14.5Bloom · AnNot started

Prioritising the backlog

Reading depth

What you'll learn

Reuse the course's own model — prioritise by used × standard-impacting × cost weighted by upgrade severity, delete dead code, sequence the rest wrap-versus-rewrite, and keep one visible worst-first list.

  • Prioritise on used? × standard-impacting? × cost-to-fix (module 8), weighted by upgrade-blocking severity (the readiness audit).
  • High-usage, standard-impacting, low-cost first — most upgrade risk retired per unit of effort.
  • Unused code → decommission policy (mark, watch, delete), not remediation — deletion is the cheapest fix.

A readiness scan on a real estate returns more findings than any team can fix at once, so prioritisation is the whole game — and the course already gives you the model. Module 8's migration loop prioritises on three axes: is the object actually *used* (SCMON), does it touch a *standard object the Simplification Items are changing*, and what is the *cost to fix*. The readiness self-audit applies the same logic at the practice level, weighting each risky pattern by how hard it blocks cloud adoption (direct table writes and modifications weigh most). Reuse that weighting rather than inventing a new one.

The resulting rule of thumb: high-usage, standard-impacting, low-cost findings go first, because they retire the most upgrade risk per unit of effort. Unused code is a candidate for the decommission policy — mark, watch a cycle, delete (the capstone) — rather than remediation; the cheapest fix is the code you delete. The wrap-versus-rewrite decision (the decoupling-cockpit matrix) sequences the rest: wrap cheaply now where a released equivalent is far off, rewrite where the released API is ready.

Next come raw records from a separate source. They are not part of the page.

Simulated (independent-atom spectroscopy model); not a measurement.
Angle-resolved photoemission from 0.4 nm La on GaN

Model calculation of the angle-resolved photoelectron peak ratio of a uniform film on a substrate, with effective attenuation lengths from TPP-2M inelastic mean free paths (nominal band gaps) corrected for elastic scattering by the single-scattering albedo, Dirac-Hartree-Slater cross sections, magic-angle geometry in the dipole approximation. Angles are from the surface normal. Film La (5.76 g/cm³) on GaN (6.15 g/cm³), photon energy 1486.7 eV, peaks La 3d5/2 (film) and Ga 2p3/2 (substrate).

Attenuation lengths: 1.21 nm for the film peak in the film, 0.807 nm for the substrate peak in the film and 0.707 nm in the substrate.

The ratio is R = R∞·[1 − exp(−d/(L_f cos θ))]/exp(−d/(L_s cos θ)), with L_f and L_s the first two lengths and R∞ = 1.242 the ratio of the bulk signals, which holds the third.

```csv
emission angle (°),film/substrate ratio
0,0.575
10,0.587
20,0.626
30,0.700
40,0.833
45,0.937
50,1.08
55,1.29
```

Make the priority visible. A single ordered list — deep-linked the way the readiness audit links each finding to the module that fixes it — keeps the team working worst-first instead of cherry-picking easy wins, and lets a lead defend why item B waits while item A ships.

Key points

  • Prioritise on used? × standard-impacting? × cost-to-fix (module 8), weighted by upgrade-blocking severity (the readiness audit).
  • High-usage, standard-impacting, low-cost first — most upgrade risk retired per unit of effort.
  • Unused code → decommission policy (mark, watch, delete), not remediation — deletion is the cheapest fix.
  • Sequence the rest with wrap-versus-rewrite (the decoupling-cockpit matrix).
  • Keep one visible, ordered, worst-first list so the team doesn't cherry-pick easy wins.